Six Steps to Pass the Data Science Take Home Challenge

Six Steps to Pass the Data Science Take Home Challenge

Overview

How many times have you seen these exact words? Hopefully not much in your data science interview process. But if you’re one of many data scientists looking for a job, you might find yourself working on a data science take-home assignment in a zipped file with a requirements pdf that’s ten pages long.

The recruiter promises that there’s an intricate grading process on your assignment that shouldn’t take more than a couple of hours. But suddenly it’s 2:30 AM, three days later, 15 hours of coding exhaustion put in, and you haven’t even thought about trying that GAM model to see it improve your model’s F1 score by three percent. Why is this sort of thing continuing to happen? Why are companies wasting the candidate’s time still without any sort of feedback on the take-home?

The truth is that the process works as a filter for many companies that don’t have a standardized interview process. Development of technical interview questions requires a history of knowledge on the part of data science teams that just does not exist yet compared to software engineers.

So if you must, have to, and there’s no other choice, to do a take-home assignment. Here are a few steps to take to ensure a smoother process.

1. Understand Expectations

It’s difficult to push against a company who is interviewing you or going to be interviewing you. But understanding the full expectations of the data science take-home challenge will be the key to passing it successfully.

Here’s an email template to use with the recruiter.

Hi Recruiter’s Name,

Thanks for sending over the take-home assignment. I’m excited to start it and will be sure to send it back in X days with my completed solution.

Additionally, I was wondering if I could be provided with a set of general guidelines on how the assignment will be graded. I definitely want to be sure I’m focusing and demonstrating the correct skillset for the take-home and not accidentally going down a rabbit hole.

Lastly, I would really appreciate it if after I send in my take-home assignment that I could get some feedback on it, regardless of whether or not I move on in the interview process. It would really mean a lot to understand what I did wrong or where I excelled for my own technical growth.

Thanks!

2. State Assumptions Everywhere

Try to immediately tally up a list of questions that you can send to the recruiter/hiring manager after receiving the take-home challenge. Even after getting answers to your questions or receiving no answer, make sure to then state your assumptions in your data science take-home challenge. What do I mean by that?

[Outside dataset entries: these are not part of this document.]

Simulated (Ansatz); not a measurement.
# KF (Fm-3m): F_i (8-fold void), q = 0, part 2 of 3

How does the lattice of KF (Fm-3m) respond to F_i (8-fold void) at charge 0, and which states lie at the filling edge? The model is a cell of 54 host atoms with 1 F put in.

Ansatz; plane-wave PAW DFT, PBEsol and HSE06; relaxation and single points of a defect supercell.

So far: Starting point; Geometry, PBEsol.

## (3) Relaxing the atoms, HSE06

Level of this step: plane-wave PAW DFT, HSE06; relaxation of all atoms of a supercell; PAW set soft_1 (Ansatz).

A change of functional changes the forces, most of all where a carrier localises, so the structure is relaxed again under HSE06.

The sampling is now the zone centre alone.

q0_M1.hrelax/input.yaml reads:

What if you decide to only use a naive imputation model to fill in missing values instead of an advanced technique? State it. Write it in a comment. Do something where they understand your limitations to the amount of time you’re spending on the assignment.

Write up everything that you think needs to be known to your grader. Hiring managers forgot how long it took to write code and build models. They’re managers. They don’t write code.

3. Do the Modeling Basics

coding

Here’s a general checklist that will probably take you at least a minimum of three hours.

  • Data cleaning
  • Minimal feature selection
  • Impute missing values
  • Create a classification pipeline
  • Try training with a couple of sci-kit learn classifiers
  • Tune hyperparameters with grid-search

Boom. Now your implementation will reach the general minimal baseline of what they’re expecting. Dependent on how long you work on feature selection, it could go plus or minus an extra two to three hours.

4. Make the Take-Home Challenge Readable

Here’s a great guide toward code organization and readability for data scientists. It’s about structuring your project in an easy-to-digestible manner. I stumbled upon this randomly, but it completely makes sense. The Cookiecutter data science framework allows for a standardized process for data science projects. Taken directly from their website:

  • Collaborate more easily with you on this analysis
  • Learn from your analysis about the process and the domain
  • Feel confident in the conclusions at which the analysis arrives

I will note that it will definitely take you more than a few hours to organize your project with the complete format. But then again you already understood the cost when you decided to do a data science take-home assignment.

5. Write Tests and Comments

Did I mention documenting everything in your head onto paper? That includes writing comments and testing your code if it’s applicable. Readability is as important as the efficiency of your code and if you write nice comment blocks on each function, it will help communicate how your code should function and why you re-factored it the way you did. Follow the general Python conventions to make sure you’re solid.

6. Summarize Your Thought Process

Remember in high school English when all papers consisted of an introduction, content, and then conclusion, which repeated the introduction? Do that but in under 500 words. At the end of the day, the most likely scenario is that the person looking at your take-home assignment will spend a grand total of five minutes of their time understanding it before moving on back to browsing Reddit. You want to make it as easy as possible for them to understand your data science take-home challenge as being the best possible take-home challenge ever.